Contributed by Maryann Conniff-Perez“If you want to understand any women you must first ask about her mother and then listen carefully.”
Anita Diamont – The Red Tent
This has been the premise we have existed under for all of our existence – Women – We are our mothers. YES – we are, BUT we are also our fathers and to understand any women you must listen carefully to how she talks about her father.
From my earliest memories to today my father has had a major positive (or at least from my viewpoint) impact on the woman I am. Of course I am a compilation of the influences of many, my mother, my siblings, my friends, my husband, but the deeper tread of me I truly believe is my father.
No I do not come from “Life with Father” or “Leave it to Beaver” nor would I want to.
I come from a family that under today’s criteria may even have been labeled somewhat dysfunctional.
Dad worked hard, came home –crashed in his bedroom – went back to work. Then sometimes on weekends went in to a second job.
Mom took care of all of us
And then the relatives, Grandpa and the Aunt, who lived with us on and off – a whole different element to life in our house.
Oh and before I forget, my father has polio and gets around on crutches. I say before I forget because for all of my life this has been just who he is, and not a point to make. Until I went to school I had never even realized this difference.

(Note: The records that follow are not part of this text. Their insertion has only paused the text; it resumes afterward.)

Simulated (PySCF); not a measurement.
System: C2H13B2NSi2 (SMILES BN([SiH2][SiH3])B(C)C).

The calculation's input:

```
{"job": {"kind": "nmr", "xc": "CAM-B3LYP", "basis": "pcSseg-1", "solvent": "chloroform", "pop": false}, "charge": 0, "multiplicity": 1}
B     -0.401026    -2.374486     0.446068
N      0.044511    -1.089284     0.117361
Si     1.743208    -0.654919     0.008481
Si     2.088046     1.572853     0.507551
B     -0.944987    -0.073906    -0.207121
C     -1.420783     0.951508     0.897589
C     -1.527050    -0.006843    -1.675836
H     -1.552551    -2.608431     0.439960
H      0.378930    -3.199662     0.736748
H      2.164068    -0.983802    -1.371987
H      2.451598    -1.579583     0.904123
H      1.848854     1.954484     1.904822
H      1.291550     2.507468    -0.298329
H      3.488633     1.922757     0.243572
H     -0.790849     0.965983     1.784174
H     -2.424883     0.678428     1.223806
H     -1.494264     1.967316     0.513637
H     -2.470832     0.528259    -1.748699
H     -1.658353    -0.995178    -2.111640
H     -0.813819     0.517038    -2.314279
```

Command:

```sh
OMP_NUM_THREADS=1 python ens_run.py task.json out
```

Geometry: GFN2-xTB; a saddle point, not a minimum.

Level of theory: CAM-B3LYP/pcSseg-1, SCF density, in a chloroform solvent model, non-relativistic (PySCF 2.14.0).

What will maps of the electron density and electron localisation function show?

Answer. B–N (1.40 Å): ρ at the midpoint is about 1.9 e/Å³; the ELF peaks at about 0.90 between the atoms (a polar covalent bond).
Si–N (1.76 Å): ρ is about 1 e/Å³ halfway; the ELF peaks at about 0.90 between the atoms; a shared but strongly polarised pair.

IN the 50’s men didn’t have much to do with the early days of their children. But I think our early days forged our bond. During my 1st years of life my mother worked days and my Father nights, so diaper changing, feeding and rocking were part of his life as well as my mother’s.
BUT, where my real memories kick in are in my parents’ bedroom at night after my father came home from work. A special treat was to be able to spend the evening with Daddy and watch TV in the bedroom. During commercials you could share your day, your adventures and at some point, I don’t know when, my father started sharing his day with me.
He would tell me about the lab he worked in, bring me home pieces of copper at different stages – engaged my curiosity.
At this time he also started sharing his love of reading, reading anything. My father would read scientific journals and comic books one right after the other and with as much enjoyment. I started to love reading too and this is an important thread that links me to my father. Encouragement to learn. He always encouraged me to try, to experience. There were no boundaries (or at least in my naive world) to what I could read. And I will admit that reading let me escape from the normal, every day existence.
As I got older we stopped sharing (or so it felt during those teen years) but he was still there encouraging me, putting up no boundaries.
I once felt that there should have been more guidance, more direction given to me to structure my life.
But then I realize the experiences I would have missed then and now.
My father gave me:
a love of knowledge – for itself – not for commercial gain
a desire to experiment – and an understanding that there is no failure here
just a possible redirection
a need to be independent
Today as adults he is still there encouraging me – pushing me to experiment, to be what I want to be not what is expected.
My father has shown me through every stage of his life that we never stop learning, we never stop growing, and we should not let artificial walls stop our progress if that progress is what we want.
I am my mother, I look like her outwardly and we will always have a mystical bond.
BUT – I am also my father and happy and proud to be so.
Now a new awareness has emerged in my thoughts and feelings about my Dad.
As I re-read my thoughts from a few short years ago and reflect on my recent loss of “Daddy” (yes even at 59 years old he always was and always will be Daddy to me) I would not change anything just add to the GLADNESS.
The last year or two of his life was not a typical glad time for him or for me, as how could the thought of your own demise be. BUT I am glad that I was his rock, his companion, his trust and anchor. Even among the sadness it was a journey I am glad I had with him. We talked about things I do not think he would have discussed with me, we argued as adults, we laughed as adults and he relied on me, his daughter, which gave me strength as this was from a man who never relied on anyone – a new element of our relationship. The aging process of a parent is hard but as in every step of our life together I am so glad to have had the opportunity to have him and to realize that I am GLAD that he was my father, never a doubt!